A recent exhibition in Le Bal, Paris, featured a retrospective of the work by Stéphane Duroy. Again and Again contained a selection of hung prints on the ground floor and an installation of his reworked book, Unknown, in the lower level.

Belfast, Irlande du Nord, decembre 1971

The prints displayed his wanderings through Europe over the post-war decades, including Berlin, Britain, and Belfast. This is a documentation of someone who has been affected by conflict, and in a sense, still carries this with him.

Evidence is revealed downstairs. Duroy’s journeys took him to America, where he found a refuge of sorts. Like millions before him, he understood its emancipatory promise of forgetting the past in order to survive. And the promise of opportunism and the pioneer spirit.

Unknown revisited

But is this a delusion? What are we running from? Where are we going? When do we find contentment? What is destroyed in the process of constant renewal?

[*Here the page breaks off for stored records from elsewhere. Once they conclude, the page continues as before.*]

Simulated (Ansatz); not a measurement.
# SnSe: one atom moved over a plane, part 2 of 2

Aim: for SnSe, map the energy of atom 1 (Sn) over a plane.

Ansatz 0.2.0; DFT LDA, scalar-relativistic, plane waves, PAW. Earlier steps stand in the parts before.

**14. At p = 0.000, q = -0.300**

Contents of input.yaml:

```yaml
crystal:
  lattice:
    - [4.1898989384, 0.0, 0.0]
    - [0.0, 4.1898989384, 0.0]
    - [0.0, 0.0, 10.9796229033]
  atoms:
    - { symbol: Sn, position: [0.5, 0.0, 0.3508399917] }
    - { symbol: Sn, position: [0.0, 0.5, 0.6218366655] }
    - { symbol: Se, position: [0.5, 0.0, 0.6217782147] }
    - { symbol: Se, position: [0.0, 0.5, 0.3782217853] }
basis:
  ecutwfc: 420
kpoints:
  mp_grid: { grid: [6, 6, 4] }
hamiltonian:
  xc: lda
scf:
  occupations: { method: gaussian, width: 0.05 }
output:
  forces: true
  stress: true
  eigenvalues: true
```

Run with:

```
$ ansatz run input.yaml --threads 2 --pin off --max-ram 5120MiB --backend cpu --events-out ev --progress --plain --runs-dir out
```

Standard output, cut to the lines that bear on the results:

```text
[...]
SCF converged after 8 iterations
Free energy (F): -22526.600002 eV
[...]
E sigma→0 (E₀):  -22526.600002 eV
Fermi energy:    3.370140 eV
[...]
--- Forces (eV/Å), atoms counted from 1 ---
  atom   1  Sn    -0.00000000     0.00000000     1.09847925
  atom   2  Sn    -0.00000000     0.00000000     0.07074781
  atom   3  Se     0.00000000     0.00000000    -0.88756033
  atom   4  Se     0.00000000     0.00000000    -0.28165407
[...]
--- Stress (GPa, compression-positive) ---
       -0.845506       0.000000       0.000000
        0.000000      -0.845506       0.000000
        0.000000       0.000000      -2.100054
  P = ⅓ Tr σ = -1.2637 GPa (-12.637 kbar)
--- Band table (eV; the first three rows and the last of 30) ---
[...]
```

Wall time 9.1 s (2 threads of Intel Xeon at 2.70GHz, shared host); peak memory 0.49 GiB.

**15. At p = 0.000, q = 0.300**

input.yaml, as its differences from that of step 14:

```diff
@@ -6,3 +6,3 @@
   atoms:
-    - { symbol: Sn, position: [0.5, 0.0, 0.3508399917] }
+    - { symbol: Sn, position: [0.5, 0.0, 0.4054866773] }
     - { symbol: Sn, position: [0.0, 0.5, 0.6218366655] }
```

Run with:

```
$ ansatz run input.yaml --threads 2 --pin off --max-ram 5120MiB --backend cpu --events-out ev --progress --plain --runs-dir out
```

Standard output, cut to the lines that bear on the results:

Duroy expresses this conundrum through a reworking of Unknown. He got ahold of 100 copies of the first version and literally deconstructed and reconstructed them into alternative versions, with various images overlaid and juxtaposed with others. The result is Unknown #2: The Endless Reworking of a Book.

The exhibition is a wonderfully creative and amazing display of this process.

Again and Again is arguably a postmodern masterpiece. Duroy has applied his personal experience of modernism — the wars, the escapes, the recoveries — to show that the narrative you tell depends on which bits of memory you select.

Duroy’s work made a perhaps unsurprising impression on me, as my own journeys have included Berlin, Britain, and Belfast. These places, with others in the world, grapple with history, culture, and experiences in building cohesive societies.

Stéphane Duroy demonstrates this artistically, and we should too.